Not all toilets are created equal…or at least not the same. In Italy, for instance, I ran into toilets that flushed with a chain hanging down from an overhead tank, a button on the wall, a big red button on the floor, or a button on the top of the tank. And this doesn’t even consider how one flushes a Turkish toilet (more on that later).
At one place I couldn’t find any means by which to flush the toilet. I finally gave up! When I unlatched the stall door to leave, the toilet flushed. Yikes! Am I the only one that got punked by that?

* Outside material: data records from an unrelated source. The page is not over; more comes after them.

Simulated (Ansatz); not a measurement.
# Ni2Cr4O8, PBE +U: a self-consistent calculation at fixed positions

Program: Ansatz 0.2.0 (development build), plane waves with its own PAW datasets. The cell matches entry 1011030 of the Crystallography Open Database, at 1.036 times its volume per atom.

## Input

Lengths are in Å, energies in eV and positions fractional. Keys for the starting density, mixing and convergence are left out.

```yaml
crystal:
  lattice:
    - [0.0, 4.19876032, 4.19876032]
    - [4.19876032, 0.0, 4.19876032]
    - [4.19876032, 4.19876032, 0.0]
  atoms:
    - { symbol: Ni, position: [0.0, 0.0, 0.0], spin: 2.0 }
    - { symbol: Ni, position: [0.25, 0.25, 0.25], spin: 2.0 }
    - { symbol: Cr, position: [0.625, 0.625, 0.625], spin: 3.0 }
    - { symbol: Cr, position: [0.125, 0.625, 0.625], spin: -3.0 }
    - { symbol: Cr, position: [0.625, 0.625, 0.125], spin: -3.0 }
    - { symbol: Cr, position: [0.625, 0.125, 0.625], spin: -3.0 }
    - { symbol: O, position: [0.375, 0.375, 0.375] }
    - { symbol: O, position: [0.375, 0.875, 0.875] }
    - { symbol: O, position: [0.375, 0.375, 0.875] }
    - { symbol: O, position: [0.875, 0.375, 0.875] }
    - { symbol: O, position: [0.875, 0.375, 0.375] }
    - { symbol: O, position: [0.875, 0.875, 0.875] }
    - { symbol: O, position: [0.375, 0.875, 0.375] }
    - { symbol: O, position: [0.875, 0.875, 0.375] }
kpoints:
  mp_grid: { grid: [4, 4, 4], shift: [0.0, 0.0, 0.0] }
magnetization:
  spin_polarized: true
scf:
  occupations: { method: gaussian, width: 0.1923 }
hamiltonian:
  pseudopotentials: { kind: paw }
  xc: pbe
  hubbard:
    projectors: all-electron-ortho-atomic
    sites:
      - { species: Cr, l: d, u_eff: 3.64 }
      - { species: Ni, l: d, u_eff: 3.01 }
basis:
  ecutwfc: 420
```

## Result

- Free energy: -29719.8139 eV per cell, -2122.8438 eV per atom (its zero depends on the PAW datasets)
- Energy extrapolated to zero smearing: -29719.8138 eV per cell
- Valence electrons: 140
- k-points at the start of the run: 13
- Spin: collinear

Not thinking much about the toilets, other than will I be able to find one if needed, I was hanging with a local who had stopped for a bite at a bar (that, too, is another story). She then asked for the bathroom key. The bar keeper gave her the key. My friend asked if I need to go to the restroom (yay, a restroom), and of course I accepted. When we got to the small restroom and unlocked the door, she said she just needed to put on her lipstick then I could use the restroom. With lipstick applied, she headed out. I entered to find no toilet. There was what, to me, looked like a shower drain pan on the floor.
I beckoned for my friend to come back. I told her that I did not know how to use that restroom. She educated me on it being a Turkish toilet (also known as a squat toilet, Indian toilet, etc.) and told me how it works. My face probably gave away what I was thinking, and she told me to wait and I could use the restroom at our next stop.
Sadly, I did not take a photo. I did not see how to “flush,” but my friend had told me to stand back when I flush because water might get on me otherwise. Thank goodness for bathroom options!
At one point I had to pull a chain in order to flush the toilet. It was the old school kind with the tank up near the ceiling. By this time, I was so used to having to look around for the flushing mechanism that at a restaurant in Italy, I got a bit confused. I looked around and saw a chain, which I pulled. The chain, I guess, was to summons help. A loud buzzer rang. Thankfully, I then saw the button, flushed and returned to my table. No emergency personnel showed up. They were probably thinking…another silly American!
Sinks could be complicated as well. Sometimes water turned on with a foot pedal on the floor. I actually like that as there is less to touch with clean hands.
Several places had bathrooms that were a combo for men and women. One stall for men and another for women. The lavatories might be shared.
Still other facilities offered a toilet and a bidet. My friend was very kind and answered tons of questions about bidets. I do get it now, but I have yet to test one out.
Of course, in London, you may have to pay to use the loo. Many public toilets in parks or on the street cost 20 pence to enter.
No matter where you have to go to the bathroom in Europe, you may want to have some toilet paper with you. It is not always available.